Hi Carrie! I feel the same way about 4.1, in that it evokes a strong reaction from the reader in regards to the treatment of Hero. It's extremely frustrating to see Claudio pass such judgment on someone he barely knows and has never exchanged words with. The fact that he does not converse with Hero in the scene, but instead only speaks to Leonato, Don Pedro or the Friar, further emphasizes the lack of a real relationship between Hero and Claudio, and also comes off as Claudio not even having enough respect to speak directly to Hero. I also think the emotion evoked by 4.1 is the reason 4.2 returns to the comedy of Dogberry and Verges.

ladida said...

I despise Claudio. I honestly do not see the supposed love he has for Hero. First, he is overly concerned with her dowry. Second, he is unwilling to woo Hero directly (how do you have a romantic relationship with someone when you don't speak to them?) Third, he is willing to leave Messina the day before his wedding. Fourth, he degrades and humiliates her with a speech that I find much more offensive than Benedick's at 2.3.6-30. And lastly he has no problem marrying another woman (who conveniently also has no brother, according to the Norton note on pg 1464) even though he thinks he is the reason Hero is dead! Where in his actions does he ever exhibit feelings of love?

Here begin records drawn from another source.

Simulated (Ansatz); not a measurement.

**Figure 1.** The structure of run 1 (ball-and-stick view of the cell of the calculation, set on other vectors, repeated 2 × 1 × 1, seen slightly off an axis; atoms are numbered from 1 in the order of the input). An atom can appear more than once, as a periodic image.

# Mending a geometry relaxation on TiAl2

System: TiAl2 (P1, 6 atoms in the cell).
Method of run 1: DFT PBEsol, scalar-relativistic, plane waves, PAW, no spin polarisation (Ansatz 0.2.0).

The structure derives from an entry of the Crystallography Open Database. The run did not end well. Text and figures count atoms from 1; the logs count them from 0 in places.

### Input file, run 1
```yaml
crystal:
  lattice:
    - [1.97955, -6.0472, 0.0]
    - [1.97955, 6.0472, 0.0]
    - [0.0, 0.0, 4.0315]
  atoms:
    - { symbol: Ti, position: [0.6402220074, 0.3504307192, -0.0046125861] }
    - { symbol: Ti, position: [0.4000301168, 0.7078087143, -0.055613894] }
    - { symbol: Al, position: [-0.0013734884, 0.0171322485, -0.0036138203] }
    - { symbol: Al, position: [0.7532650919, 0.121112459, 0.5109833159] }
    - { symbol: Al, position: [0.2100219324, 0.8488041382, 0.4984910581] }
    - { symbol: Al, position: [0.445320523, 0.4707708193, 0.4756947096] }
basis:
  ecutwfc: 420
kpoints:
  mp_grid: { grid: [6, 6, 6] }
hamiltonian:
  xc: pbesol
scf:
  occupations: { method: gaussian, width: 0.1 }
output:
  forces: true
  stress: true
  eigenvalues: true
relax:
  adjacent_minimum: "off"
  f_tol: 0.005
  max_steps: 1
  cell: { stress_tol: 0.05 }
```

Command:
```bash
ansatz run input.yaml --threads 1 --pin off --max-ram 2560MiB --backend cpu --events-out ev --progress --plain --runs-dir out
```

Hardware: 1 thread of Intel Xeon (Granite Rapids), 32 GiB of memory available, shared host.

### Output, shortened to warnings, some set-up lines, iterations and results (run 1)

I was more able to understand Leonato's actions, reprehensible as they are. I related him to King Lear. In his speech at 4.1.19 he racks his brain to understand how someone he gave birth to could have shamed him so much. The relationship he has with Hero is one in which she represents him, so even the slightest taint of her reputation is a taint of his own: it signals something corrupt within himself, which is why he wants both Hero and himself to die. He, I think, suffers from the same mortification as his daughter. Because his relationship with Hero is so colored by his relationship with his own psyche, his overly reactionary response to the accusation is more acceptable than Claudio's, whose response is simply evidence of his lak of feeling towards Hero. I've never read Othello, so I'm interested to see how he'll react in the same situation; I also wonder if Benedick would react the same if someone accused Beatrice. (Although she would probably be able to defend herself.)